Thursday, January 6, 2011

Request For Support on the Caribbean Political Union

Dear Brother/Sister

The Clement Payne Movement of Barbados is convinced that our Caribbean leaders are giving up too easily on the imperishable dream of political union and the establishment of a Caribbean nation.

Other people have been prepared to struggle for decades and to undergo many sacrifices, including armed struggle and loss of lives, in order to achieve their goals of unity and nationhood. Our leaders, on the other hand, seem to believe that three or four decades of irritating frustrations is enough to justify their abandonment of the dream and the struggle.

Well, we beg to differ, and we are prepared to make an effort to revive and re-energise the quest for a political union of the CARICOM countries.

We really do believe that the time is ripe for the governments of the 15 Caribbean Community nations to commit themselves to a step by step process and a timetable for establishing a political union of our CARICOM states.

To this end, we have come up with the idea of drafting the text of a resolution which we propose to make available to Parliamentarians in all of the CARICOM nations. We further propose to request them to table a country specific version of this resolution in their national Parliament with a view to securing its adoption by their legislature during the year 2011.
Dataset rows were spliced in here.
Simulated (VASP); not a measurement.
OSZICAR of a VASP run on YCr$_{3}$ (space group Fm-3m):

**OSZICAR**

We are sending you the text of the draft resolution – in its Barbadian guise - and are requesting that you consider this matter and give us your feedback, advise and support. The draft resolution is as follows:-

UNION OF CARIBBEAN STATES RESOLUTION

Whereas the people of the 15 member states of the Caribbean Community (CARICOM) share a common geographical space, history, kinship and cultural identity, having undergone almost identical processes of European conquest and colonisation, forced migration from the continents of Africa, Asia and Europe, slavery, slave trade, indenture-ship, resistance to slavery and colonialism, Emancipation, labour rebellion and organization, de-colonisation and the conscious development of a Caribbean variety of political and cultural nationalism;

And whereas these common and shared realities have long impelled the people of these territories to conceive of the value and desirability of welding their relatively small separate states into one large unified multi-territory nation state under a Federal system of government;

And whereas this popular conception of geographical, political, economic and cultural unity was embraced and nurtured by the early pioneers and architects of the Caribbean Labour Movement, and found its most forceful expression during the decades of the 1930’s, 40’s and 50’s in the multiple demands of the ‘Caribbean Labour Congress’ for the de-colonization and self-government of the British West Indian colonies under a unified, multi-territory Federal system of government;

And whereas the progressive political wing of the Caribbean Labour Movement gave autonomous expression to these demands with the formation in 1956 of the West Indies Federal Labour Party, a coalition of labour oriented political parties based in the various British West Indian colonies;

And whereas this deeply felt authentic popular desire for the establishment of a sovereign, independent, federated nation state of the Caribbean was frustrated and subverted through the British Colonial Office’s imposition of a colonial, non-self-governing British West Indian Federation between the years 1958 to 1962;

And whereas ever since the collapse of the British West Indies Federation in 1962 the people of the member states of the Caribbean Community (CARICOM) have been embarked on a collective journey back to realizing the unitary independent Federal nation state vision of the pioneers and architects of the Caribbean Labour Movement, a vision that is implicit in the work and ideals of the earliest craftsmen of Caribbean independence and nationhood – the leaders and statesmen of the Haitian Revolution;

And whereas, to date, the most significant landmarks in this collective journey have been the establishment in 1968 of the Caribbean Free Trade Area (CARIFTA); its transformation in 1973 into the Caribbean Community and Common Market (CARICOM); the 1981 establishment of the Organization of Eastern Caribbean States (OECS); the 1989 Grand Anse Declaration committing CARICOM to the creation of a Caribbean Single Market and Economy (CSME); the work and the 1992 report of the independent West Indian Commission; and the inauguration in 2006 of the Caribbean Single Market;

And whereas these institutions and measures of economic integration, intra-Caribbean trade facilitation, functional cooperation and coordination of external economic relations have been important achievements, yet they fall short of the ultimate goal of political union and collective nationhood, and do not provide the people of the Caribbean Community states with a strong enough mechanism for protecting their welfare and advancing their collective economic, cultural and political objectives;

And whereas the world has entered an era fraught with dangers and disadvantages for small developing nations, and characterised by a fundamental dislocation in the European and North American based international capitalist order and a relentless system of economic globalization that is forcing small developing nations to expose themselves to the full blast of international competition;

And whereas it has become absolutely clear that the only mechanism potent enough to protect the well being and welfare of the people of the Caribbean Community states, to create a concrete and practical basis for the development of new regional industries and structures of production, to deliver enhanced economic and life opportunities to the masses of our people, to maintain the cultural uniqueness and integrity of our Caribbean region, and to ensure the continued existence of the sovereignty, independence and dignity of our people, is the merging of the separate nations of the Caribbean Community into one strong regional nation state.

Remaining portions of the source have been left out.